In late 1874, Bosco began his own photography studio as “Bosco & Megler.” (Alex J. Megler) Both of Portland’s 1875 directories, compiled late 1874, list the studio. Advertising began on February 13, 1875 in the Oregonian “Bosco and Megler Photographers, No. 127 and 129 First Street, Portland, Oregon, This New and Magnificent Establishment Has Superior Facilities, and Produces as Fine Work as any on the Coast. All Work Warranted. Only one Flight of Stairs.” The location was in Monastes’ building at First and Morrison. In March, 1875, they announced they had a “new solar camera.” This was an early enlarger that was mounted on the rooftop and focused the sun’s rays through a condenser lens to make enlargements directly from a negative (rather than making an enlarged copy negtive.) In addition to portraiture, Bosco & Megler also did view work and published stereocards, which are very rare.
Bosco & Megler’s studio lasted less than 8 months. They were not successful in the photography business. The Oregonian of August 18, 1875 noted “Buchtel and Stolte have opened in their large, elegant and convenient rooms in Goodnough’s new building. First and Morrison streets. The rooms were arranged especially for the business and will rank with the best in the country. The firm have recently purchased the business of Bosco and Megler and engaged the services of Mr. Bosco, whose reputation is A No. 1 as photographer.” Actually, what happened is photographer Dennie Hendee (q.v.) took over the building, and perhaps got some of the equipment. Buchtel probably bought what equipment and supplies were leftover. (The author has seen B & M photograph mounts overprinted with Buchtel’s imprint.)

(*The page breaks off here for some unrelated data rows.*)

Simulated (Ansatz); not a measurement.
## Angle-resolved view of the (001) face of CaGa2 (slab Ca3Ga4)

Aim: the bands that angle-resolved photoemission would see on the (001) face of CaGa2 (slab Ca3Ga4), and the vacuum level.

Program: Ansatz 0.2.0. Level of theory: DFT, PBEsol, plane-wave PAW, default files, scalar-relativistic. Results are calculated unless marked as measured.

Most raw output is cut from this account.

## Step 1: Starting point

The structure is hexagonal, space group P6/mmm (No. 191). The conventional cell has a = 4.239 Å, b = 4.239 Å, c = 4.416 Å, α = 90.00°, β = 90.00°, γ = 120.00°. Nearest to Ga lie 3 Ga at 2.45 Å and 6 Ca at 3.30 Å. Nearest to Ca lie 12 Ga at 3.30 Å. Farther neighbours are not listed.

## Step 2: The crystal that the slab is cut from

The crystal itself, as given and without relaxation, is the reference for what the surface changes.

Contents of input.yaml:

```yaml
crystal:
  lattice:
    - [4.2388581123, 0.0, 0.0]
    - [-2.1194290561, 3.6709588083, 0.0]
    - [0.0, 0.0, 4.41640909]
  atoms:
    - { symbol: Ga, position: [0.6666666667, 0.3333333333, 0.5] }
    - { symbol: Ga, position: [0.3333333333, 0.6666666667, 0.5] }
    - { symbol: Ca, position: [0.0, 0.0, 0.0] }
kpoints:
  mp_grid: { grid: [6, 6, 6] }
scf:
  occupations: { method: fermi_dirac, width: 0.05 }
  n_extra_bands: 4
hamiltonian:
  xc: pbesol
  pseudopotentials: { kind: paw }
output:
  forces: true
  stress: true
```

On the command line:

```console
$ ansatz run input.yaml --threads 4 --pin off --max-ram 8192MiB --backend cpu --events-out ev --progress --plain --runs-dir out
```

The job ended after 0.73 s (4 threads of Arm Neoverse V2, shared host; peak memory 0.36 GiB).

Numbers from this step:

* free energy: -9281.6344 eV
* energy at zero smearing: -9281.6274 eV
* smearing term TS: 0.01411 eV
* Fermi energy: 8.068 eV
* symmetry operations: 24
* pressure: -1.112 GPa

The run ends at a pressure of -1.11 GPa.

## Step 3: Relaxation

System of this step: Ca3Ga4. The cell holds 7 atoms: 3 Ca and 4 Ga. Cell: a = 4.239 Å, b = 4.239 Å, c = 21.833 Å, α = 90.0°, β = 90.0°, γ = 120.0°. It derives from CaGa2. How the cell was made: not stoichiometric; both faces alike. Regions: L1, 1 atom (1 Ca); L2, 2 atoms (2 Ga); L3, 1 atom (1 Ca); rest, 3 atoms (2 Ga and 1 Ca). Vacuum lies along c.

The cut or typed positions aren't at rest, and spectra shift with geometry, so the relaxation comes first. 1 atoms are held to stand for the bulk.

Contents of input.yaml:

Bosco’s employment with Buchtel was probably very intermittant. Next month, in September, Bosco went on tour as a magician. He was in Seattle in September and Victoria in January, 1876. On October 27, 1876, Bosco was in San Francisco and registered in the city’s Great Register that he was a photographer, born in Germany, was currently a resident of the Lick House, and was 30 years old. In September and October 1877, he was reported as touring mining camps in Montana. He died a year later in New Orleans. His obituary appeared in the October 19, 1878 Seattle Intelligencer and noted “Died- We have heretofore neglected to mention that among the victims of the yellow fever scourge, well known on this coast, who recently been carried away at New Orleans, was Carl Bosco. Mr. Bosco was a photographer by profession, but is better known as a showman in the magic art. He made a tour of the Sound in this line of business in 1871, and made friends and acquaintances.”
Alex J. Megler left Portland after the studio was sold. He moved to Astoia, where he had previously lived since 1865, and by May 1887 was co-owner of the Occident Hotel. In 1879 a newspaper correspondent remarked “Mr. Megler … is one gentleman out of a thousand that understands entertaining guests, and will succeed.” The hotel became famous and Megler was frequently mentioned in society columns as he traveled. He died in San Francisco on August 29, 1900. He was returned to Astoria for burial.